How the US and UK are fighting non-war wars
September 18th, 2006When America bombed Afghanistan in 2001 and invaded Iraq (with the help of the UK) in 2003, most of the mainstream media were on hand to celebrate the “victories” in the rapid, heroic “wars”. But as those conflicts drag on and the toll of civilians and soldiers mounts to appalling levels, it is noticeable how the media have become coy about the w-word. For “war” is rarely mentioned in the coverage.
In effect, these two conflicts have become “non-war” wars. Take for instance The Guardian’s coverage of Afghanistan on Thursday September 14. A 14-paragraph page lead headed “Nato faces crisis as calls for troops goes unanswered” describes the conflict as “the biggest test facing the alliance in its 57-year history”. The “recent offensive” against the Taliban is said to be “going well” by a Nato spokesman. But nowhere is the war word mentioned. An editorial in The Guardian on the same day describes Nato as “helping bring peace and stability to Afghanistan” while the “intervention” “is deploying massive firepower and measuring its success in dead Taliban”. Intriguingly, the Taliban are said, en passant, to be fighting a “fully-fledged guerrilla war”. But nowhere is the w-word associated with the Nato forces.
On September 7, a page two report in The Sun on Afghanistan nowhere included the word “war”. In The Guardian of the same day, its report on the deaths of three British soldiers in Afghanistan mentioned “clashes” and “fighting” – but never “war”. The Observer of 3 September was typical in reporting “operations against Taliban insurgents”, a “vital and dangerous mission” and “an offensive against hideouts of Taliban insurgents” – but again the paper was strangely coy over the w-word.
Intriguingly, The Guardian of September 4 quoted prominently the views of the new head of the British army, Sir Richard Dannatt, that British soldiers “were not fighting the fourth Afghan war”. So “war” can be mentioned – but more easily in the negative. A Guardian leader on the same day (merely echoing Dannatt) commented on “full-scale combat operations” and suggested that jibes about refighting Britain’s imperial wars were just that – “jibes”.
And in the reporting of Iraq, while fears of “civil war” are increasingly in the news, the attacks by the British and Americans on local insurgents are rarely defined as “war”.
Yet while war is rarely mentioned in relation to Iraq and Afghanistan, “militaryspeak” is paradoxically everywhere in the coverage of modern Britain. Time after time, Fleet Street trots out the dull, all too predictable, unimaginative metaphors of warfare, fighting and battle. Looking at just a recent crop of mainstream newspapers there are countless examples – across all the sectors, tabloid, mid-market and “up-market” and in all areas: sport, politics, business, arts reviewing, travel writing.
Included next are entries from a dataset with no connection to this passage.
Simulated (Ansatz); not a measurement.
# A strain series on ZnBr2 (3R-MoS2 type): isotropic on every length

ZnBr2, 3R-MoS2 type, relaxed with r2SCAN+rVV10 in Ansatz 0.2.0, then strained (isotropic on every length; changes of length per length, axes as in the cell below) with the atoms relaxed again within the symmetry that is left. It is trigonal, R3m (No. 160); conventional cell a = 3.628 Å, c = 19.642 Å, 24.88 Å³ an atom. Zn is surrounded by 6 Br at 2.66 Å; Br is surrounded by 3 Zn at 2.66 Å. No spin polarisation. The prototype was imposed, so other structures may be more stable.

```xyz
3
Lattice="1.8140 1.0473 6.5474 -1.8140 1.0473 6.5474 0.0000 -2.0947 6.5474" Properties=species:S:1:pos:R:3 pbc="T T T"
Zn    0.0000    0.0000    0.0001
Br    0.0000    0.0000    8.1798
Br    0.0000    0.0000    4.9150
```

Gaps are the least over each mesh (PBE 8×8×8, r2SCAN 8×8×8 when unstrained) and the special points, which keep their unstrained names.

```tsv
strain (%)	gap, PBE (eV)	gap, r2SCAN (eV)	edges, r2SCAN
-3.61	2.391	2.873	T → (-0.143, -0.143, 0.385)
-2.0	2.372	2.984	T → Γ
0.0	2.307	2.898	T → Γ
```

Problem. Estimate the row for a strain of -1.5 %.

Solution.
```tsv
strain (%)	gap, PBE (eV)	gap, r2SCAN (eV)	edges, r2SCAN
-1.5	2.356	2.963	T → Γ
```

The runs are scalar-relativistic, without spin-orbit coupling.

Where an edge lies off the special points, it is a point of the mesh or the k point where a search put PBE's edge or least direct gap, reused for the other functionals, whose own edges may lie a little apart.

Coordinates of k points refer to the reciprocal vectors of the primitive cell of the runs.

Politics is everywhere represented as warfare by other means. Take for instance, the Mirror’s coverage on September 5 of the leaked Downing Street memo, outlining Tony Blair’s departure plans. It talks of the “machinations in the No. 10 bunker” over the “battle plan”. And the Blair/Brown spat is constantly represented as “warfare”. The Observer of 3 September headlined a three-page feature on the Labour leadership crisis “The Final Battle” while the standfirst spoke of the “brutal endgame” and the intro of “old-fashioned political warfare”. Similarly, the Daily Star on September 4 talked of the “war of words” between the opposing camps.
After six junior ministers quit on September 6, the “war” coverage reached hysterical heights. Under the front page splash headline “Dirty War”, The Sun highlighted the “guerrilla war” being waged within the government while political editor George Pascoe-Watson reported the Chancellor’s acolytes using “dirty bombs” to dump Blair from office. A Guardian headline referred to the Blair/Brown camps engaged in “political warfare” while reporters Will Woodward and Patrick Wintour examined attempts of Blair’s allies to quell the “civil war”. A Cabinet aide comments: “This is a military organised coup.”
Mindless military metaphors also tend to dominate coverage of newspaper circulations. For instance, on 3 September, in a piece headlined “London faces war of the free newspapers”, Mark Kleinman in the Sunday Times reported on “the opening shots of London’s latest media war” as the Metro and Lite faced new competition from City AM and Thelondonpaper. Over in the Independent on Sunday, Jane Thynne reported on the capital’s “freebie war” with all eyes on the “battle of the free newspapers”. On 28 August the Guardian reported on the “war of words” between Associated Newspapers and News International over the freebie launches.
George Orwell was always keen to stress journalists’ responsibility to preserve high standards of English. A new collection of his brilliant “As I Please” columns in Tribune (edited by Paul Anderson) is published by Politico’s next month. And in these he constantly harangued the perpetrators of bad grammar.
In “Politics and the English Language” of April 1946, Orwell called for an end to “dying metaphors”, “pretentious diction”, “meaningless words” and the jargon of political writing. He wrote: “In our time, political speech and writing are largely the defence of the indefensible…Thus political language has to consist largely of euphemism, question-begging and sheer cloudy vagueness.” He called for us all to “jeer loudly” whenever we heard or read some “worn-out and useless phrase”.
Orwell was always optimistic in his language campaigning. He argued that “the decadence of our language is probably curable” and he highlighted the way in which a few “silly words and expressions” had been discarded from the language through “the conscious action of a minority”. So is it not important now to jeer every time we see a crass, militaristic metaphor – and work as journalists in every possible way to eliminate them from our language?
• Richard Keeble is Professor of Journalism at Lincoln University and taught at City University from 1984 to 2003.